Exploring under logs and other covering objects is a great way to open up a new world of nature awareness. I hope you will give this a try in your neighborhood, but remember to be responsible and create as little impact as possible. Also, please never collect wild animals – they should always remain wild. A responsible explorer can learn a lot about the hidden world of the forest floor. I would love to see what you discovered in the microhabitats in your very own backyard – this could be on a tree, a small garden or even a patch of grass. Please feel free to send me your photos or questions to the email listed below: jmarshall@greenacres.org

01 May 2020

Being Green 101

Being Green 101

Greenacres is the place to be – be green that is! Being green is one of our 4 values that help guide our mission. We strive to recycle the best we can, and that means taking extra steps to ensure we are reducing as much waste as possible. Here are our top five tips for being green.

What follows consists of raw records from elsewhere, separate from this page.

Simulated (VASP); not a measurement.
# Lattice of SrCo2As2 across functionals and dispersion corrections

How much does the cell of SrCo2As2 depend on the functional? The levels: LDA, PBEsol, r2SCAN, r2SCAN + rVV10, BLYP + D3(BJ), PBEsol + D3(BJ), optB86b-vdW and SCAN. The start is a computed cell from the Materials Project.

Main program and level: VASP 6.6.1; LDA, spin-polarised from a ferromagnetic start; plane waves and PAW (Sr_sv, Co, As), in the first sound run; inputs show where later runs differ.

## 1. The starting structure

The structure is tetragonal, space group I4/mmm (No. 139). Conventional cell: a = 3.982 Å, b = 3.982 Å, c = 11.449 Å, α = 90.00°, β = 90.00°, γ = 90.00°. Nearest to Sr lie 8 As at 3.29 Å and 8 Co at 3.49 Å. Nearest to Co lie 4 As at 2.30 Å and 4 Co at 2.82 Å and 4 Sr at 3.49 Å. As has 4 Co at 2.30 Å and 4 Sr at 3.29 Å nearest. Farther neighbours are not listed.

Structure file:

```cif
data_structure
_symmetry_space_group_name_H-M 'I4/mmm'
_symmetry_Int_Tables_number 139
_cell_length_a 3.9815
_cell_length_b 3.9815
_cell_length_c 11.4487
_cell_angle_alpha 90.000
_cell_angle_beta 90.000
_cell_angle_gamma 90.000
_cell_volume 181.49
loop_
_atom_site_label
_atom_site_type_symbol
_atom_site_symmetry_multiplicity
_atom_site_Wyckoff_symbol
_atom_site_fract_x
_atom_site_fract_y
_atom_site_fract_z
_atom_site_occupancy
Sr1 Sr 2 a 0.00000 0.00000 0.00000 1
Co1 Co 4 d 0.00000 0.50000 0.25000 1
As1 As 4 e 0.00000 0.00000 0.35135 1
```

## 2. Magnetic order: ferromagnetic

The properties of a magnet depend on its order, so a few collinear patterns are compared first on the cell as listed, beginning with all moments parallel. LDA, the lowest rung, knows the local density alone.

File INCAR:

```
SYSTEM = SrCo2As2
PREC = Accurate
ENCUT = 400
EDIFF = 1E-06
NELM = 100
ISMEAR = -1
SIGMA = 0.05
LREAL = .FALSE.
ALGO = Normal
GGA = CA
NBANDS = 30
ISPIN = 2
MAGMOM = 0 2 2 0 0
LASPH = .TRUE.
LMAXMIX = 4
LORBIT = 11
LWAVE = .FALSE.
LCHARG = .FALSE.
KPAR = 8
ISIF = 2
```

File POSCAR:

Tip #1: Educate yourself! You cannot recycle correctly if you don’t know what can and cannot be recycled. Learn what your local municipality (Rumpke-Cincinnati, OH) accepts for curbside recycling. There are 5 categories of curbside recycling: paper & cardboard, glass, metals, cartons, and plastics. You can always check out Rumpke’s website for more information. They even offer free tours of the Material Recovery Facility (MRF), which can help you gain a better understanding of why they collect what they do and where these things ultimately end up. Ask questions! Find some good resources that you can ask questions to get specific answers. Feel free to email us at lnichols@green-acres.org to get some answers.

Tip #2: Start composting! According to a Hamilton County Solid Waste Composition Study (2018), 14.9% of landfill waste is food waste. Some of the food waste are food scraps that could be composted and turned into usable soil, instead of sent to the landfill. In addition to food waste, the study also showed there was another 16.9% of landfill waste that was yard waste, which also could have been composted! Looks like it’s time to start your own compost bin in your backyard. If you don’t want to start a backyard bin you can look into a compost service. There are several composting services in the Cincinnati area, including Go Zero, which lets you drop off compost to a station!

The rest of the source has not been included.